3 moments from history that rhyme with this story — and how they unfolded.

May 2013

AP phone records seizure (2013)

The Justice Department secretly subpoenaed two months of phone records for about 20 Associated Press reporters, hunting the source of a story about a foiled Yemen bomb plot. The AP called it a massive and unprecedented intrusion into news-gathering.

Then

The disclosure drew bipartisan criticism and public apology pressure on the department.

Now

Attorney General Eric Holder tightened the rules for subpoenaing reporters, making media-leak investigations harder to pursue.

Why this matters now

It shows the same tool in reverse. Where 2013 ended in tighter limits on going after reporters, the 2026 task force builds a standing machine to do more of it.

2010

James Rosen named as co-conspirator (2010)
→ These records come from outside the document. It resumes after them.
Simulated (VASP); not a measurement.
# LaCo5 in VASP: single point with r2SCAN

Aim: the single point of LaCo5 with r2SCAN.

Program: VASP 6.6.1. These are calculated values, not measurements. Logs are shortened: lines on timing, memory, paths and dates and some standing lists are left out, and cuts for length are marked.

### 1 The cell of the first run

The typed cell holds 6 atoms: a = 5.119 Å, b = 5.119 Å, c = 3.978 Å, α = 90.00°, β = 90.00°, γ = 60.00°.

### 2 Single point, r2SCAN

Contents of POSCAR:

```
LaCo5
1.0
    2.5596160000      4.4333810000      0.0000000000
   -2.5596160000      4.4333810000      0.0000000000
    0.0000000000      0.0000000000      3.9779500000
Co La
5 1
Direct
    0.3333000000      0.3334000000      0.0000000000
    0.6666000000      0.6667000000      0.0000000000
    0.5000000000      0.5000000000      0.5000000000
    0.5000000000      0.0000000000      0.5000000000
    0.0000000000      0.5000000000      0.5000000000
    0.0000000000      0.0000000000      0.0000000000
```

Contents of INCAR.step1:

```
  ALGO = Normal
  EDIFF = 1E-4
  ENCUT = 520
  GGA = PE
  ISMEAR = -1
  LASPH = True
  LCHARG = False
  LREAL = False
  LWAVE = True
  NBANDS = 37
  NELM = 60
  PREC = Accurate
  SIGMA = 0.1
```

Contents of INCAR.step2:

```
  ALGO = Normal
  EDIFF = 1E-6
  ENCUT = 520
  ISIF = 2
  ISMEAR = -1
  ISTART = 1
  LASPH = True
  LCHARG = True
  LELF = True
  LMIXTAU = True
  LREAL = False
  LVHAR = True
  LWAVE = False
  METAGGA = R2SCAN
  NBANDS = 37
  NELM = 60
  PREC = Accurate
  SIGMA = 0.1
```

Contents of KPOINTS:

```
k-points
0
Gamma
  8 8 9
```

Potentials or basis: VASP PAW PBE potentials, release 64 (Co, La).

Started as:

Investigators labeled Fox News reporter James Rosen a possible co-conspirator under the Espionage Act to get a warrant for his emails and phone logs in a State Department leak case. No charges were ever filed against him.

Then

The tactic sparked an outcry once it became public in 2013.

Now

It fed the debate over whether the Espionage Act can be turned against journalists, not just their sources.

Why this matters now

The 2026 task force revives that question. Subpoenaing reporters directly tests how far the government can reach toward the journalists themselves.

June 1971

Pentagon Papers (1971)

The Nixon administration tried to stop the Times and Washington Post from publishing a secret history of the Vietnam War leaked by analyst Daniel Ellsberg. The Supreme Court ruled 6-3 that the government could not block publication.

Then

The papers kept publishing and Ellsberg was charged, though his case later collapsed over government misconduct.

Now

The ruling set a high bar against prior restraint and became the anchor case for U.S. press freedom.

Why this matters now

It marks the constitutional floor this story sits above. The 2026 effort targets sources and reporters after the fact, not publication itself, the line the 1971 case drew.